SMS authentication is a simple and effective way to add extra protection to online accounts and we strongly advocate it. Most large services offer it as documented in recent articles on setting up this type of security for Google/Gmail and PayPal. Oddly, despite a growing number of anecdotes of fraud, Amazon only recently started offering the option for US account holders and it is still not enabled for UK account holders.
Or at least we thought that was the case.
Thinking laterally, it turns there is an incredibly simple way to enable two-factor SMS for UK users without having to wait until it is formally launched some time in 2016. All that is needed is an Amazon US account, something that many UK users will have anyway as a facility to send gifts to US relatives or to get hold of items not offered in the UK. This works because even though the UK and US accounts require different passwords and have separate portals, they are still linked by name, primary address, primary credit card and email ID. That applies to security which is managed as a single platform across countries.

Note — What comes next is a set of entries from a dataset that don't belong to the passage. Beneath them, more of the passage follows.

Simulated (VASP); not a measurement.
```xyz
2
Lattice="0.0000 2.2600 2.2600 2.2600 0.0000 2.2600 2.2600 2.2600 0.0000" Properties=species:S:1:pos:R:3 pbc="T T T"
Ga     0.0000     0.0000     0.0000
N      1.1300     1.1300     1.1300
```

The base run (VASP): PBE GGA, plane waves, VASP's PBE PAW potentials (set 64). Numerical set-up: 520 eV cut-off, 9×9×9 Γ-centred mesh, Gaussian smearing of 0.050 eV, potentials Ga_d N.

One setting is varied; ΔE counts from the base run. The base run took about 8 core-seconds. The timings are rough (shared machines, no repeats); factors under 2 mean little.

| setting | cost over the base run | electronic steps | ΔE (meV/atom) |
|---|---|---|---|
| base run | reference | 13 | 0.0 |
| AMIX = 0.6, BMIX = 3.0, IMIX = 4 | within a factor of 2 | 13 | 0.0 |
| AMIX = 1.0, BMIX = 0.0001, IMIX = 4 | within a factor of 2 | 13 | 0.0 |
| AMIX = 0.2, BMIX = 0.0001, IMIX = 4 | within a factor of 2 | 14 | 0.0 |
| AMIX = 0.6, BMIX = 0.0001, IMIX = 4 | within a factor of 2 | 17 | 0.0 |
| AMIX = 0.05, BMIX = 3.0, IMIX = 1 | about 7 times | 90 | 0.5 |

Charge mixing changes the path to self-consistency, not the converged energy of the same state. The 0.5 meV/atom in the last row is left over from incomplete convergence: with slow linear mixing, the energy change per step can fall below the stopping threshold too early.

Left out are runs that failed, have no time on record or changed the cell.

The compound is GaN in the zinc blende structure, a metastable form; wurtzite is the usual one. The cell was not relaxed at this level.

Amazon two-factor SMS authentication – Your Account setting
Once armed with the Amazon US account, simply log in and find ‘Your Account’ > ‘Change Account Settings’. US users now have an extra option, ‘Advanced Security Settings’. At this point the user will be asked whether they want to enable SMS authentication.
Enter a UK mobile number, typing the six-digit SMS code sent to that handset. A backup mainline number can also be specified, a good idea in case the mobile is lost or out of action for some reason. This can be verified either by SMS or by receiving the same code via automated voice call.
As with Google Authenticator, Amazon also offers an app that will generate the same code from a smartphone even if there is no mobile service. Some people might find this more convenient.
To avoid having to generate a code every time the user logs in, Amazon allows individual devices (i.e. a PC, smartphone, tablet, etc.) to be whitelisted. Remember, however, that any new device from which Amazon is accessed will require a code every time the account is accessed unless it is added to the exception list.
From now on when visiting the UK Amazon, the service will ask for an authentication code even though that service if not officially enabled. The ‘Advanced Security Settings’ option even now appears under ‘Your Account’. Note that devices whitelisted for the US service will need to be whitelisted a second time for UK logins.
It is likely that SMS authentication will be offered to UK users in due course (we were unable to confirm when), at which point the US account will no longer be necessary. We still think it is poor that Amazon has lagged other big service providers in such an important form of security. As the world's number one e-commerce firm, Amazon could also do a lot to raise some awareness of the technology and its advantages.
Don’t live and learn, enable it now.